While we chatted freely over the weather and the crops, some chance expression escaped me to show that I had regarded him as a clergyman of the Established Church. He at once, but with peculiar delicacy, hastened to correct my mistake, and introduced himself as the Roman Catholic Dean O'Shaughnessy. " I am aware whom I am speaking to," added he, pronouncing my name. Before I could express more than my surprise at being recognised where I had not one acquaintance, he explained that he had read of my being in the neighborhood in some local paper, which described our mode of travelling and led him at once to guess our identity.
After a few very flattering remarks on the pleasure something of mine had afforded him, he said, "You are very hard upon us, Mr. Lever. You never let us off easily, but I assure you for all that we bear you no ill will. There is a strong national tie between us, and we can stand a great deal of quizzing for the sake of that bond."
I knew that he was alluding to his order, and when I said Something-I cannot remember what-about the freedoms that fiction led to, he stopped, saying, "Well! well! The priests are not very angry with you after all ; if it wasn't for one thing."
"Oh, I know," cried I, " that stupid story of Father Darcy and the Pope."
"No, no, not that ; we laughed at that as much as any Protestant of you all. What we couldn't bear so well was an ugly remark you made in Harry Lorrequer,' where-when there was a row at a wake and the money was scattered over the floor-you say that the priest gathered more than his shut', because--and here was the bitterness-old habit had accustomed him to scrape up his corn in low places! Now Mr. Lever, that was not fair, it was not generous, surely."
The good temper and the gentlemanlike quietness of the charge made me very uncomfortable at the time, and now, after many years, I recall the incident to show the impression it made on me,-the only atonement I can make for the flippancy.
I had begun this story of Jack Hinton at Brussels, but on a proposition made to me by the publisher and proprietor of the Dublin Magazine to take the editorship of that journal, I determined to return to Ireland.

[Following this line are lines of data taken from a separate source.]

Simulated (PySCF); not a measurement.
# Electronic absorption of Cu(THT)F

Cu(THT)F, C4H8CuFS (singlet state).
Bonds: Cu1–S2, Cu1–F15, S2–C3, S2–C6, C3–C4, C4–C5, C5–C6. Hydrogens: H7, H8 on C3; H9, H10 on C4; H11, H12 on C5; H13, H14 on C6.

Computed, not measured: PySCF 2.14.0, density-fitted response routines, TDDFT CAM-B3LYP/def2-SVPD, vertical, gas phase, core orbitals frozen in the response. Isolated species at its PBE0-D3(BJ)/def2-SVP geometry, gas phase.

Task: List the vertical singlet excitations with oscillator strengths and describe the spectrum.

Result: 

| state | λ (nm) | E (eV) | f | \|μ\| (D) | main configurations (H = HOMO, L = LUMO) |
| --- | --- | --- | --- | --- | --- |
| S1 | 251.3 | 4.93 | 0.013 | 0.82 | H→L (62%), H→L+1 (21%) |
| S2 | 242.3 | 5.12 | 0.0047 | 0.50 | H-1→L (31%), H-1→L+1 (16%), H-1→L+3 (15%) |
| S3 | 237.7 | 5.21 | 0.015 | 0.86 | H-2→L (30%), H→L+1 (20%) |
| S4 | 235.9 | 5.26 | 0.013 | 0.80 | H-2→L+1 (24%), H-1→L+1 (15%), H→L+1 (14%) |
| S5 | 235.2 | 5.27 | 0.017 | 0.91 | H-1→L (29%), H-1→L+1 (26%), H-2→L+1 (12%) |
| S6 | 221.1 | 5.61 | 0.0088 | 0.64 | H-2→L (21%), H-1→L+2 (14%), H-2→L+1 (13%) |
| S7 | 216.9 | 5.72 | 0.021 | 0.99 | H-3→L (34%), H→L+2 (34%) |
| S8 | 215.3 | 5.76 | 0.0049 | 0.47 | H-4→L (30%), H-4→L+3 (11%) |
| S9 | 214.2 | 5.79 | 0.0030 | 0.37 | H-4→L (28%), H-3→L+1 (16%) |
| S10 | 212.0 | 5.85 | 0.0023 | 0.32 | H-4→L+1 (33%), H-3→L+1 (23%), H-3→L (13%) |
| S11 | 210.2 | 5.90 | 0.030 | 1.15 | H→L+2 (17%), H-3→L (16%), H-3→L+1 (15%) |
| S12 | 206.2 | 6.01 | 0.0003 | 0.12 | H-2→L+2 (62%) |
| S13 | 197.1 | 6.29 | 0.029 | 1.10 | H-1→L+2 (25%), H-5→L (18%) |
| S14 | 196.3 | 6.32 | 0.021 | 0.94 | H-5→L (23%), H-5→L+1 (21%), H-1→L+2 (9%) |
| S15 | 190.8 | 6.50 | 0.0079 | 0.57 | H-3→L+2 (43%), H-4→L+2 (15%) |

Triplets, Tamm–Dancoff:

To do this I was not alone to change my abode and country, but to alter the whole destiny of my life. I was at the time a practising physician attached to the British Legation, with the best practice of any Englishman in the place, a most pleasant society, and, what I valued not less than them all, the intimacy of the most agreeable and companionable man I ever knew in my life, whose friendship I 'have never ceased to treasure with pride and affection. I dedicated to him my first book, and it is with deep gratitude and pleasure I recall him ,while I give the last touches to these volumes.
There is one character in this story, and only one, to which imagination contributed scarcely anything in tire portraiture, though I do not pretend to say that the situations in which I have placed him are derived from facts. Tipperary Joe was a real personage ; and if there are among my readers any who remember the old coaching days between Dublin and Kilkenny, they cannot fail to recall the curious figure, clad in a scarlet hunting coat, and black velvet cap, who used, at the stage between Carlow and the Royal Oak, to emerge from some field beside the road, and after a trot of a mile or so beside the horses, crawl up at the back of the coach and over the roof, collecting what he called his rent from the passengers. A very humble tribute generally, but the occasion for a good deal of jesting and merriment ;-not diminished if by any accident an English traveller were present, who could neither comprehend the relations between Joe and the gentlemen, nor the marvelous freedom with which this poor ragged fellow discussed the passengers and their opinions.
Joe-I must call him so, for his real name has escaped me-once came to see me in Trinity College, and was curious to visit the Chapel, the Library, and the Examination Hall. I will not pretend that I undertook my office of cicerone without some misgivings, for though I was prepared to endure all the quizzings of my friends and acquaintances, I was not quite at my ease as to how the authorities-the dons-as they are called elsewhere, would regard this singular apparition within academic precincts. Joe's respectful manner, and an air of interest that bespoke how much the while place engaged his curiosity, soon set me at my ease, the ready tact with which he recognised and uncovered to such persons as held rank or station, at once satisfied me that I was incurring no risk whatever in my office of guide.
The kitchen and the sight of those gigantic spits, on which a whole series of legs of mutton were turning slowly, overcame all the studied reserve of his manner, and he burst out into a most enthusiastic encomium on the merits of an institution so admirably suited to satisfy human requirements.
When he learned, from what source I do not know, that I had put him in a book, ho made it-not unreasonably, perhaps -- the ground of a demand on my purse, and if the talented artist who had illustrated the tale had been accessible to him, I suspect that he, too, would have had to submit to the levy of a black mail ; all the more heavily, as Joe was by no means pleased with a portrait which really only self-flattery could have objected to.
Hablot K. Browne never saw him, and yet in his sketch of him standing to say his "good-bye " to Jack Hinton, at Kingston, he has caught the character of his figure and the moping lounge of his attitude to perfection. Indeed, though there is no resemblance in the face to Joe, the pose of the head and the position of the limbs recall him at once.
I have already said elsewhere that the volume amused me while I was writing it. Indeed, I had not at that time exhausted, if I had even tapped, the cask of a buoyancy of temperament which carried me along through my daily life in the sort of spirit one rides a fresh horse over a swelling sward. If this confession will serve to apologise for the want of studied coherency in the narrative, and the reckless speed in which events succeed events throughout, I shall deem myself much indebted to the generous indulgence of my readers.
I am now, so far as this book is concerned, at the end of my explanations. My excuses for its shortcomings, its errors, and extravagances, would not-were I to undertake them-be so easily dismissed. For my reader's sake, and for my own, I will not enter upon them, but write myself-for the favour which has not remembered these blemishes, nor suffered them to damage the tale in its effect as a whole.